De Koninck argued that modern liberals, both left and right, had become voluntarists skeptical about our knowledge of what is good. Believing that the individual will determines what is good, they were left with only aggregate and conventionalist conceptions of what is good.

For this reason, under a liberal anthropology, what we find is that conformism, social proof and consensus become the only operational test of truth. This runs very deep — and it is why liberals avoid the merits and just try to enforce various cordons sanitaires; why they all turn like schools of fish in response to political events; and why they are more willing to cut off political deviants even at the level of private friendships.1 This is the positivist, and relativistic result of a voluntarist and individualist account of the person — and we can readily see the political effects of this all around us.

De Koninck was trying to warn us. He was pointing out that the liberal account of the person — in both right-and-left liberal terms — lacks a proper conception of our common desire for the good. He proposed that one of the reasons liberal anthropologies lack this proper conception of human desire is because they lack the conception of the Final End of the person. The putatively secularized and neutralized account of human dignity helps to ensure that the liberal goes on lacking this concept of the Final End — and then one imagines silly ahistorical end-of-history fantasies like liberalism-without-end, and transhumanism.

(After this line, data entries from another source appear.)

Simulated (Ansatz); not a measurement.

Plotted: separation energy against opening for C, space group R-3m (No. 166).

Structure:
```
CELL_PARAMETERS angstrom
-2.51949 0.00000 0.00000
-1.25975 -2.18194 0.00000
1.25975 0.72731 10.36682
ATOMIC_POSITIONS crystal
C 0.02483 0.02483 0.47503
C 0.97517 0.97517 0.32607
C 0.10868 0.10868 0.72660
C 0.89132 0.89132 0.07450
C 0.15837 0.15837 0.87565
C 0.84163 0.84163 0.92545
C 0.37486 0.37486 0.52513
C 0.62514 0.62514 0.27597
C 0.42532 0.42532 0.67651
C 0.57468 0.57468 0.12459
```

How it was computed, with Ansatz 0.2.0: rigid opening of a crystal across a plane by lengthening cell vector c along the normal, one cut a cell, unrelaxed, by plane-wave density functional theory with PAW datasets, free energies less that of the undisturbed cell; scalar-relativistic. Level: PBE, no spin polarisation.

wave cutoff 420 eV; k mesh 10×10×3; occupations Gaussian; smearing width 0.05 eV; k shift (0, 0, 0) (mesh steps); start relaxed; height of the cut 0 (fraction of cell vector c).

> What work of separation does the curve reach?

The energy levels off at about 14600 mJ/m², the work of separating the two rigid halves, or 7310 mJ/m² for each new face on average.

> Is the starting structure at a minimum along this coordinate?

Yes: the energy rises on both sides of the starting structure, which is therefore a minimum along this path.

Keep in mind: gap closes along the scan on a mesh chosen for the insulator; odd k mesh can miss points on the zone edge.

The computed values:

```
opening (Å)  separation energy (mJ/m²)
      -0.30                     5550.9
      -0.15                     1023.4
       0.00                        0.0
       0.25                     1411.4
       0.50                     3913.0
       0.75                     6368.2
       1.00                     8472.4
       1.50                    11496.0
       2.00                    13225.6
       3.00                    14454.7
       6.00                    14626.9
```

De Koninck’s famous interventions apparently had little effect on Maritain, or at least his interventions didn’t persuade, since the United Nations’ 1948 declaration on human rights that Maritain helped to draft included no reference to God or the image of God at all. Nor did the declaration understand the person in relation to a proper notion of the common good. Instead, we find in most political uses of “dignity” a very individualized and secularized concept of the person which obscures rather than clarifies the good which to be protected and served.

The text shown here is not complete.